I don’t want to discourage potential readers, but they should know this is lightweight scifi, and only moderate “military” fiction. Its a decent first attempt or minimalist short set of novellas, but I found it jarringly weak on the science.

Several times the book says ships came to a “halt” in the middle of orbital and battle maneuvers. The “lightning” weapon is very hard to square with even a single semester of electromagnetism.

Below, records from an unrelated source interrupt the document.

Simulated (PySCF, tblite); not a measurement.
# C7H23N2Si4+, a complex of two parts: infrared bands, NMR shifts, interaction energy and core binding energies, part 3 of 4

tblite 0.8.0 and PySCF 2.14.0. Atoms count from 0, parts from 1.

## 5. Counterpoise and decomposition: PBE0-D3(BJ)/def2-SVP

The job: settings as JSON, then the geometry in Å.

The “black hole” weapon kept getting applied as if any black hole must have an ultra-strong gravitational field, seemingly oblivious to the fact that “small” black holes are completely possible (and would be much more practical to create, assuming you have to create them with energy or mass “on-hand’ as opposed to borrowed from…. somewhere). But a black hole with a mass of 100 kg would require 90 million Gj to create (if a 100% efficient mechanism is assumed), yet the event horizon would be smaller than a proton, and its gravitational field would be minuscule at radiuses larger than a proton! As a weapon, such a black hole would be lucky to collapse a couple atomic nuclei, not spaghettify whole ships or function as a navigational slingshot tool. Such an object would probably be more deadly by just having a nicely charged accretion disk, relativistic jet, or maybe an unnaturally high spin rate. The weapon that creates these BH’s is summarily described as “interdimensional,” but no further attempt is made to lend credibility to how such a device could exist – nor how a device could create and “fire” a concentration of energy capable of collapsing into a BH without it immediately wreaking havoc on the very device that just “fired” it. And speaking of “spaghettification”, the radius of a BH event horizon hugely impacts the difference in tidal forces, such that a “practical” BH weapon would just tear materials apart, while solar-mass BH’s would be able to tug on near and far parts of a falling object enough to say it might “spaghettify’ something, while a supermassive BH would just gently tug an object crossing its EH.

I also had trouble continuing to suspend my disbelief when mutual AI-hacking was represented as a medieval battle inside a VR stage.

So, for some light entertainment, its all right, but I personally think there are more entertaining books to read that don’t short-change the science so much. In fact, I dont think getting the science right(-enough) would weaken the story or make a novel unapproachable. It definately is better than feeding the scientifically-illiterate more illiterate-punch.